As DeKalb County CEO Burrell Ellis went into campaign mode in November 2011, he had concerns: Months earlier, the county had passed a steep property tax hike. Commissioners were often siding against him. And there was growing talk about doing away with his job — by dumping DeKalb’s unique CEO-style of government.
Ellis, a buttoned-down Ivy Leaguer, had won his first term as CEO in 2008 portraying himself as the sober, steadying hand who would reform a troubled government. Now facing re-election and sitting on a pile of campaign cash, Candidate Ellis began in earnest an aggressive fundraising drive to keep himself in office another four years.
It was then, an indictment released last week alleges, that Ellis had the county’s purchasing and contracting director compile lists of companies getting contracts from the county so he could call them for campaign contributions.
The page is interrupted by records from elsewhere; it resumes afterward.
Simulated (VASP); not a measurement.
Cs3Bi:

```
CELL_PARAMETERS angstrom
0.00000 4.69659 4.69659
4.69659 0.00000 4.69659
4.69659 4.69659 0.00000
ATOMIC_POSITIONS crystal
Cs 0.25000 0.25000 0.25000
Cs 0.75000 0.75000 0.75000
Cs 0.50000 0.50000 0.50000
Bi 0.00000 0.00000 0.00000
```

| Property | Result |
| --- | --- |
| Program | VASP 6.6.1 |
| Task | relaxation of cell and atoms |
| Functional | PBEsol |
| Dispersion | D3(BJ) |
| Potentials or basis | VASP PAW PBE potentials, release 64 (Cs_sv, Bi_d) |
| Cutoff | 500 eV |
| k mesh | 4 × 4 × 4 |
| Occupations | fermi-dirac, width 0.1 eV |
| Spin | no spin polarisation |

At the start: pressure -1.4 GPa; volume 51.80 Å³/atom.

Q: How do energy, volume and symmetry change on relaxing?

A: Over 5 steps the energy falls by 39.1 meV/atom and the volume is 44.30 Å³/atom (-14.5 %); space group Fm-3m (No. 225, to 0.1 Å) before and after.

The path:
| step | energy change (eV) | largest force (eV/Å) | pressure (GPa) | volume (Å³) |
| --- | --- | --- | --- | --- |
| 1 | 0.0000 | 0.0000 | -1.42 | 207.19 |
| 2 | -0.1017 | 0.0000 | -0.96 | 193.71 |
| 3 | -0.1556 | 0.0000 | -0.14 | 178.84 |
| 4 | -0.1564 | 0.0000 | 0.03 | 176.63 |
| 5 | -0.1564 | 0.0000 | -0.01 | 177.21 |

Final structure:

Building a formidable war chest to scare off potential challengers and making campaign calls to contractors are business as usual in Georgia politics. In recent years, DeKalb politics has increasingly gotten sharp-edged but the indictment, pursued by DeKalb District Attorney Robert James, paints Ellis as a petty, venal politician using government workers as campaign staffers, shaking down vendors for campaign cash and then retaliating against those who wouldn’t cut checks.
Ellis has forcefully denied the charges, which seem to come out of an investigation that started 18 months earlier with a grand jury probe of the water department.
“Mr. Ellis is absolutely not guilty of the charges,” his lawyer, Craig Gillen, said Friday. “He has done nothing wrong. He is continuing to work full-time on his job as DeKalb’s CEO. We expect to fight these charges in court.”
The indictment is a stunning and ominous development in a county that has become increasingly divided between north and south. Troubles in the school system have fomented rebellion among northern communities, some of which are now seeking to form their own cities.
Ellis was elected in 2008 in part to unify the fractured county and end the divisive politics of his predecessor, Vernon Jones, who became a lightening rod for critics.
The accusations against Ellis fly in the face of the low-key, wonky, above-the-fray image that he had carefully crafted and have surprised close observers of DeKalb government.
“I am so shocked, so hurt. I can’t believe them,” said Carleen Cumberbatch, a politically active DeKalb resident who volunteers with the county’s programs for senior citizens. “It’s so petty, so miniscule,” she said of the charges. “Whether I agree with his politics, he’s a good person with a good family; his heart is in the right place.”
Viola Davis, a local watchdog who has had disagreements with Ellis, has been digging into county finances, including contracting, for years and making her findings public.
“At no time did we get information about Burrell Ellis,” she said. “It’s hard for me to see Burrell Ellis as a thief. You’ll have to have it on tape.”
Davis, who attended many candidate forums during the 2012 campaign, said Ellis was often a no-show. Even if there were political issues that could be used against him, Ellis was running against two little-known candidates, she noted. “He wasn’t worried about the 2012 elections. It’s hard for me to believe that Burrell would have to go to that degree to get people to contribute to his campaign. A lot of this doesn’t make sense.”
But the charges make a lot of sense to Jerome Edmondson, a DeKalb businessman who ran against Ellis in 2012.
“The indictments show it wasn’t a free and fair election,” said Edmondson in an interview Friday. “If he didn’t cheat and employ his illegal tactics, then there would have been a runoff.”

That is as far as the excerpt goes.